V1 Common Fields

Documents

Document

class Document(inference_type, raw_response)

Base class for all predictions.

Parameters:
  • inference_type (type[Inference])

  • raw_response (dict[str, Any])

extras: Extras | None = None

Potential Extras fields sent back along the prediction

filename: str

Name of the input document

id: str

Id of the document as sent back by the server

inference: Inference[TypePrediction, TypePage]

Result of the base inference

n_pages: int

Amount of pages in the document

ocr: OCR | None = None

Potential raw text results read by the OCR (limited feature)

Page

class Page(prediction_type, raw_prediction)

Base Page object for predictions.

Parameters:
  • prediction_type (type[TypePrediction])

  • raw_prediction (dict[str, Any])

id: int

Id of the current page.

orientation: OrientationField | None = None

Orientation of the page

prediction: TypePrediction

Type of Page prediction.

Page Fields

Orientation

class OrientationField(raw_prediction, value_key='value', reconstructed=False, page_id=None)

The clockwise rotation to apply (in degrees) to make the image upright.

Parameters:
  • raw_prediction (dict[str, Any])

  • value_key (str)

  • reconstructed (bool)

  • page_id (int | None)

value: int

Degrees as an integer.

API

ApiRequest

class ApiRequest(raw_response)

Information on the API request made to the server.

Parameters:

raw_response (dict[str, Any])

status_code: int

HTTP status code.

ApiResponse

class ApiResponse(raw_response)

Base class for responses sent by the server.

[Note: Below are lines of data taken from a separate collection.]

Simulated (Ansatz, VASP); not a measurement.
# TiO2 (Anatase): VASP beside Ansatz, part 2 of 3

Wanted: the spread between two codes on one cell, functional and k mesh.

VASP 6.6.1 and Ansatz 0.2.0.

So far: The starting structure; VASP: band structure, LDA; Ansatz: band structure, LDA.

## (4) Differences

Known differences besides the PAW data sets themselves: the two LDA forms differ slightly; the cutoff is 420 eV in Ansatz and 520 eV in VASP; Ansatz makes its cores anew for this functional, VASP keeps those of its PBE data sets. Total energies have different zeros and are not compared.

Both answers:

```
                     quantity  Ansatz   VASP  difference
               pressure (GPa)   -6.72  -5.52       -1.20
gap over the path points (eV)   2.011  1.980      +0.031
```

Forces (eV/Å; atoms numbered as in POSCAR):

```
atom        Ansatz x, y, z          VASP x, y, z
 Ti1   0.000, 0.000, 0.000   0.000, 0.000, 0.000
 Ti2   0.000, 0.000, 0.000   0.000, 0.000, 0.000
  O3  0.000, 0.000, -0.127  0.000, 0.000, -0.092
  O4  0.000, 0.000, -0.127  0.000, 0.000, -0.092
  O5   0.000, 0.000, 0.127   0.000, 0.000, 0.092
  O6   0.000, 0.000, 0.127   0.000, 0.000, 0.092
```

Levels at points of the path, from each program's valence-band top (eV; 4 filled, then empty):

Serves as a base class for responses to both synchronous and asynchronous calls.

Parameters:

raw_response (dict[str, Any])

api_request: ApiRequest

Results of the request sent to the API.

property raw_http: str

Displays the result of the raw response as json string.

Prediction

class Prediction(raw_prediction, page_id=None)

Base Prediction class.

Parameters:
  • raw_prediction (dict[str, Any])

  • page_id (int | None)

Asynchronous Parsing

AsyncPredictResponse

class AsyncPredictResponse(inference_type, raw_response)

Async Response Wrapper class for a Predict response.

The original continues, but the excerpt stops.